Our system aims to fulfill the desirable features of a good distributed system. The goals of our design were:
We intend to achieve scalability by making the central cache servers non-blocking and by using event-driven design. Non-blocking I/O ensures that there is a finite upper bound on the time for which a request keeps the server occupied. Further, in order to optimize in the case of disk I/O we fork additional processes and continue serving other requests. The event driven design implies that we use a select() based server to handle multiple user requests, rather than threads. It has been shown that the former architecture is more scalable as the latter may require an extremely large number of context switches with increasing number of requests. Our current prototype is in Java since in the short time we had, a proof of concept implementation was desired. However, we will need to look into libraries for handling event driven I/O instead of the current multithreaded implementation. There has been recent work on providing frameworks in which to work on efficient event driven I/O which could be applied to our system in the future.
The centralized system consists of a load balancer and n replicas of the central cache. The load balancer receives two types of messages from the LNSs - updates and requests. Update messages contain a newly cached entry by a particular LNS. The new entry has to be incorporated in all the replicas of the central cache, and is thus multicast to all of them. The request messages on the other hand are only sent to one replica as selected by the load balancer. We use the primary-backup approach to provide fault tolerance in the case of the load balancer. If the primary load balancer goes down one of the replicas takes over as the primary and informs its peers (replicas) as well as the clients. The next backup is decided in a distributed fashion as follows. Every replica is configured with a unique identification number. The replicas exchange identification numbers initially. The replica that does not see an id smaller than its own is the next backup. Furthermore, the replica that behaves as the load balancer in case of failure, no longer performs cache lookups.

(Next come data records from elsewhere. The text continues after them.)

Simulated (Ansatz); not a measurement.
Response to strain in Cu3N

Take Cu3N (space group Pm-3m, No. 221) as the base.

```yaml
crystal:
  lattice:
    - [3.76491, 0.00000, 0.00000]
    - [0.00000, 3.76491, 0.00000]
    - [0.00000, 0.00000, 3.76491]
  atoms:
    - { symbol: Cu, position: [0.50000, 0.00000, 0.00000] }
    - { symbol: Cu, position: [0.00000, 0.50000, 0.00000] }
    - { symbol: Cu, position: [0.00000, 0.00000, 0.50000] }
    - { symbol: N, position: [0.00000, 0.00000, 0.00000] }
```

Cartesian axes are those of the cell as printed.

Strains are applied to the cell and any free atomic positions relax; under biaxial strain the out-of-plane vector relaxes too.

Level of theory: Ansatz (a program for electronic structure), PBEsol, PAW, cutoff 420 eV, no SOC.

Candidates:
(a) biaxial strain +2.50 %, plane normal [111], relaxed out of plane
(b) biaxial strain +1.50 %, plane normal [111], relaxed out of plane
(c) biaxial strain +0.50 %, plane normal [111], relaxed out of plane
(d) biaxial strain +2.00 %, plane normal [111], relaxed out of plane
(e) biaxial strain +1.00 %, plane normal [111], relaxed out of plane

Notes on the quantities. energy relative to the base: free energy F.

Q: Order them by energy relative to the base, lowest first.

There are mainly two reasons to implement security in our system. The CCS gets some critical Requests like - "update a DNS Entry". We need to ensure that an attacker cannot submit such a request, because otherwise he will be able to map a Domain Name to an IP number of his choice. The other reason is that we want to provide our service only to registered users.
All the LNS first send their requests to the primary server, which does load-balancing for the incoming requests. We basically have a load balancer class, which can be modified to perform other algorithms for this task. When requests are received from the LNS, the primary server will handoff the connection to the cache server selected for that transaction by it. All cache servers have consistent replicated caches of DNS entries. Our system makes sure that all entries for the caches are consistent since special update packets sent from the LNS are broadcast to all cache servers. The cache servers 'snoop' for these packets on their network interfaces and update their cache entries if required. Client requests are simulated using a URL collection database, which can be dynamically programmed by the simulator for different request structure and overlap. The LNS respond to them either by reporting the IP address or making a request to our infrastructure.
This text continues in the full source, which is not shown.